1. Kurt Vile "Pretty Pimpin"
I didn't have my website or blog back in 2013, but this makes it two out of the last three years that Kurt Vile has made my favorite song. Like "Wakin on a Pretty Day," "Pretty Pimpin" is also the lead track from its respective album, but its vibe is very different. Where "Wakin" felt content to float along for close to 10 minutes, saying 'It's a beautiful day outside. Things are going on but I'm just gonna be me and roll with the punches,' "Pimpin" has more of an introspective tone to it. First of all, the lead guitar: where it wilted, lilted and felt very easygoing on "Wakin," it now feels like it's been tased and has shot Vile to life. The vibe it brings to the song - not always the case on the album, though, which is mellow overall - has the track feeling more vibrant than some of the stuff on his last album. But where Vile gets me most is the lyrics. You see the song title "Pretty Pimpin" and you're like, 'What? Is he gonna rap on this thing? Or what the hell is he gonna sing about?'
And it turns out Vile might be more perceptive than you think he's gonna be when you look at him. Remember: he's still alert even if he is adrift. This song is about Vile having that out-of-body experience when you get up in the morning, go to the bathroom, really take a good look at yourself and say, 'Damn. How did I get here? Who am I?' "I woke up this morning / Didn't recognize the man in the mirror," he sings. But he's got that wise man-charm about him, though: "Then I laughed and I said / "Oh, silly me / That's just me.""
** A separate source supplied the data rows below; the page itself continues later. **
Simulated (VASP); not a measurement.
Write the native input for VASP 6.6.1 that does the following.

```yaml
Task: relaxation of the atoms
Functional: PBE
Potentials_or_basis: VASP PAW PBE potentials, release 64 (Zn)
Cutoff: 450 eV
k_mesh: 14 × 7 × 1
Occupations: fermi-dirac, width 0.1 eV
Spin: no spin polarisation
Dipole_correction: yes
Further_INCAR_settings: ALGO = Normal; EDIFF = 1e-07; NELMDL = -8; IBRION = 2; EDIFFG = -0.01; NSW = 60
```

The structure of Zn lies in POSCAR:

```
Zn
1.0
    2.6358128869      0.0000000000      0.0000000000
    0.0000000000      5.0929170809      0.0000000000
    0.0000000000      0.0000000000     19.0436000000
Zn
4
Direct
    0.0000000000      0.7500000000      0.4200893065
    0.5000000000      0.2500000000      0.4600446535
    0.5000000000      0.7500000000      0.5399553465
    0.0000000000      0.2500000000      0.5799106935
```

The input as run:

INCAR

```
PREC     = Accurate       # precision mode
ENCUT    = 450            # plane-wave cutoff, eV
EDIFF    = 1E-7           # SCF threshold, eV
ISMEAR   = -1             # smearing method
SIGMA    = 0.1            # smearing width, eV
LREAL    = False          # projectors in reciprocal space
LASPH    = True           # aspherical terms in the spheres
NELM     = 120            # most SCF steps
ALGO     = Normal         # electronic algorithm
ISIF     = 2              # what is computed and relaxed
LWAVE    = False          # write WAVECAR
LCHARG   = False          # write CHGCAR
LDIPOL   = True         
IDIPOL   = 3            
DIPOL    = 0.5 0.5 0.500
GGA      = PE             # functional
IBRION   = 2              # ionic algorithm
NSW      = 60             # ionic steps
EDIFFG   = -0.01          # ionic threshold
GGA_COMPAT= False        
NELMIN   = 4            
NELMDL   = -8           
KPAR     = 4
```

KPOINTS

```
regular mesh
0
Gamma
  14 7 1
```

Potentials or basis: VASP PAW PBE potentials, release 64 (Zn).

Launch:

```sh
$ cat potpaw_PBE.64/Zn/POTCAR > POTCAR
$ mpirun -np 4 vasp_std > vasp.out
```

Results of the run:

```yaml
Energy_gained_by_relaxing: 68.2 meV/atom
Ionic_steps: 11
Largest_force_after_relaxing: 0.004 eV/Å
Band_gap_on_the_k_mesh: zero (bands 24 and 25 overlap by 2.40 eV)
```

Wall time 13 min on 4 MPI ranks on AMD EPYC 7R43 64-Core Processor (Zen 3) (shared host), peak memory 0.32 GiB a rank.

For me, though, it all comes together as the song begins its outro. Vile changes the lyric slightly to "I woke up this morning / Didn't recognize the boy in the mirror." Gotta say, this hits me. Especially living at home, going to the same bathroom every morning that I did when I was little, I recognize that I'm still just a kid in a growing body. Sometimes I look in the mirror and see my (super manly) facial hair and my pimples (still?!) and I can still see glimpses of the kid that used to live here. But he's fading away as I'm trying to hold onto him.
So what is "Pretty Pimpin"? "Saturday came around and I said / "Who's this stupid clown blocking the bathroom sink?" / But he was sporting all my clothes / Gotta say, pretty pimpin." I might look different than I used to - a stranger to my old self, perhaps - but damn, do I look good. Time to wash up, go out and do the damn thing. And listen to my acoustic cover of the song, burning up the YouTube charts.
2. Tame Impala "The Less I Know the Better"
As of this moment, I have the exact same amount of plays in my iTunes library of this song as I do for "Pretty Pimpin" (25). I also think I could have included one of several other tracks from the album this song is from, Currents, on this list. In light of these admissions, we'll take these rankings lightly. Anyway, Tame Impala first made a huge impression on me with their last album, Lonerism, back in 2012, and I was extremely eager for this new one. Lonerism was categorized as psych-rock, pretty much, and you could hear the Australian group's influences from The Beatles to The Flaming Lips on that record. But whereas Lonerism rocked, Currents is kind of a synthy/dance record. Make no mistake, though: Kevin Parker is a consummate musician. He locks in on bass and still provides enough live instrumentation in addition to the 80s sheen he's washed over this project.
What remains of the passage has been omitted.